יום ראשון, 9 בספטמבר 2018

Trump’s Disruptive Foreign Policy Could Be Working


Beneath the crazy talk, there’s reason to think some of Trump’s “unpredictable” policies could work.


After months of hugging dictators and dissing democrats, Donald Trump is now seen around the world as a deranged toddler—symbolized by the Trump “blimp baby” that flew over Britain this summer and is now embarking on its own world tour. But beneath all the crazy talk that comes out of the president’s mouth (and Twitter feed), there may be reason to think that some of the “unpredictable” policies he so relishes could work.

Last fall, noting that 25 years of sanctions haven’t worked against North Korea, Trump decided to shake things up, threatening to “totally destroy” that regime if it didn’t dismantle its nuclear threat. And lo, Kim Jong Un began talking—and reportedly dismantling a missile site (though he appears to be continuing work on new missiles, and the two sides are currently stalemated over further moves).
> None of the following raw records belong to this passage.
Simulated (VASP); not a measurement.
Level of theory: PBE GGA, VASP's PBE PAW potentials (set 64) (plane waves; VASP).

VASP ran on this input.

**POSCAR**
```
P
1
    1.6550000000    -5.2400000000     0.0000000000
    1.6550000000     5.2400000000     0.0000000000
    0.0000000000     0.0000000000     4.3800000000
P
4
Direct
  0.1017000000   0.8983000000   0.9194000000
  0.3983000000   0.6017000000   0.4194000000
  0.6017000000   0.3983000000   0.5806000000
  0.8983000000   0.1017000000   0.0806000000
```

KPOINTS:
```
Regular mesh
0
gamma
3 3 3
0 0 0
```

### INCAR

As for Russia, yes, Trump said unpardonable and decidedly unpresidential things at the Helsinki summit in July. And there is little doubt Russia meddled criminally in the 2016 U.S. election. But Trump also might have had a point when he said, “I hold both countries responsible” for current tensions, though the comment provoked howls of outrage on both sides of the aisle. Washington has been meddling in other countries’ democracies for a long time, and it might be useful to drop our self-righteousness and acknowledge, at least to ourselves, that one country’s “democracy promotion” is another’s DCLeaks and Guccifer 2.0. Vladimir Putin might be a thug and an autocrat, but that’s just the point: To him, there is probably no difference between what he did so nefariously in 2016 and what America did a few years earlier in Russia’s elections—openly supporting, for example, anti-Putin protests—and in Ukraine.

Moreover, Putin remains popular in Russia, while Western-style democracy does not, and there’s really nothing Washington can do to change this. What Trump appears to be pushing for, then, is a return to realpolitik, a truce on trying to change each other’s political systems, and reaching agreement where we can—for example, on Syria, Iran, North Korea and nuclear proliferation. There’s a long way to go, and Trump still might be vulnerable on the issue of collusion with the Russians. The president also needs to understand that one summit does not a foreign-policy success make. But many Americans who voted for Trump, even if they didn’t particularly like him, said they supported him because he pledged to toss out a lot of policies that weren’t working in Washington, and that he has done, if often recklessly. If he can induce Putin to cooperate more on critical issues—and if Kim does end up taking down his nuclear and missile programs—then Trump could appear to be something more of a grown-up in the years ahead.